$G \cong H$ and $G$ is simple. Then $H$ is simple as well.

Question

I think it must be true. Yet I have no rigorous proof for that. So, what I need to prove is that "group being simple" is invariant under isomorphism.

That if $G \cong H$, then either both are simple groups, or both are not simple.

Answer 1

Hint: Let $f:H\to G$ be an isomorphism and let $K\subseteq H$ be a normal subgroup. What can you say about $f(K)\subseteq G$?

Answer 2

Recall a group is simple if it doesn't have a normal subgroup other than itself and the identity group, or put another way "no non trivial normal subgroup".

So a natural proof by contradiction arises.

Since $G \cong H$ we can consider an isomorphism $\pi: H \rightarrow G$.

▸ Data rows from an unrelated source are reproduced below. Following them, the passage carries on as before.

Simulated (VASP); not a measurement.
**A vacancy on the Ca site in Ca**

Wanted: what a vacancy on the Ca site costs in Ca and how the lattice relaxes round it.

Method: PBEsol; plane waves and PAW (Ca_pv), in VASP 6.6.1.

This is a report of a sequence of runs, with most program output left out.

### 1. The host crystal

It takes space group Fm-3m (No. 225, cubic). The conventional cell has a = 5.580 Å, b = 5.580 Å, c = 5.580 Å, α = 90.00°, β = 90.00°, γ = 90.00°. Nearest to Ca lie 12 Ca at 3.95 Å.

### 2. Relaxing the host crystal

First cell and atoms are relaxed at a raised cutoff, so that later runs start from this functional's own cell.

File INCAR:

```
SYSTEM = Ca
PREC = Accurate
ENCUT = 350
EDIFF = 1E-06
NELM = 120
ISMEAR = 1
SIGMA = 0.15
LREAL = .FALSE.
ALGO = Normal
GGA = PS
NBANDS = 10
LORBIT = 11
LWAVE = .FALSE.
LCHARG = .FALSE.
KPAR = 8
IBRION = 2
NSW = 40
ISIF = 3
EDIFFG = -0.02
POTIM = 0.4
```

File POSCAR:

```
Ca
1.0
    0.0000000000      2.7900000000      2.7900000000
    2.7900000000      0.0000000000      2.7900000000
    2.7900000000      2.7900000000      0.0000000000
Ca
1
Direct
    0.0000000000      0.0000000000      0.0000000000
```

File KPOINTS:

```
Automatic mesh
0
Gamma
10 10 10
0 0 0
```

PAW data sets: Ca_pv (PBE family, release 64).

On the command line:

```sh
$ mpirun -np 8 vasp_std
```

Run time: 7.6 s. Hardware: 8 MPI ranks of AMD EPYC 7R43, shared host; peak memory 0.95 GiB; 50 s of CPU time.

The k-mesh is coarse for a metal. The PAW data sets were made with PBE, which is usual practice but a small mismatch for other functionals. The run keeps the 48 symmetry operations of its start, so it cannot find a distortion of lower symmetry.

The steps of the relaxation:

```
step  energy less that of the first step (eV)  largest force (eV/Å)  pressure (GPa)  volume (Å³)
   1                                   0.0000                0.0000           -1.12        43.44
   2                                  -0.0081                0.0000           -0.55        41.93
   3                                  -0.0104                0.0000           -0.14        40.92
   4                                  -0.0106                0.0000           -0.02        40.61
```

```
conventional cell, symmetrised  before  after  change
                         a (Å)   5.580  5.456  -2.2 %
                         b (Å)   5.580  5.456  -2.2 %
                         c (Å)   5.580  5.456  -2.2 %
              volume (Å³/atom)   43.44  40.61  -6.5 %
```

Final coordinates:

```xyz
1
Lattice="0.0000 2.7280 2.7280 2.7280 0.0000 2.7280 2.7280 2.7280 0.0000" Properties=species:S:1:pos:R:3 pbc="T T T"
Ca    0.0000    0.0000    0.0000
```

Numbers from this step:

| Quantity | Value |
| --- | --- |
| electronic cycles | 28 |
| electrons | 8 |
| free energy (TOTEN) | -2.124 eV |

Suppose now that $H$ has a non trivial normal subgroup $K$. we will show that $\pi(K)$ must be a non trivial normal subgroup of $G$.

1. $\pi(K)$ has the same number of elements as $K$ since $\pi$ is an bijection (since isomorphisms are bijections), so if it is a subgroup of G, then it must be a non trivial subgroup.

2. This question: Generalized Isomorphism Theorem for Groups, shows that the images of normal groups of $H$ must be normal subgroups of $G$ under the isomorphism $\pi$

3. We combine both, to conclude that $\pi(K)$ is a normal subgroup of G, AND is a non trivial subgroup (so it isn't the whole group or the identity), thus it MUST be a non trivial normal subgroup, a contradiction if we started by assuming $G$ is simple.

4. Thus we conclude that if $G$ is simple and $G \cong H$ then it must be the case that $H$ is simple.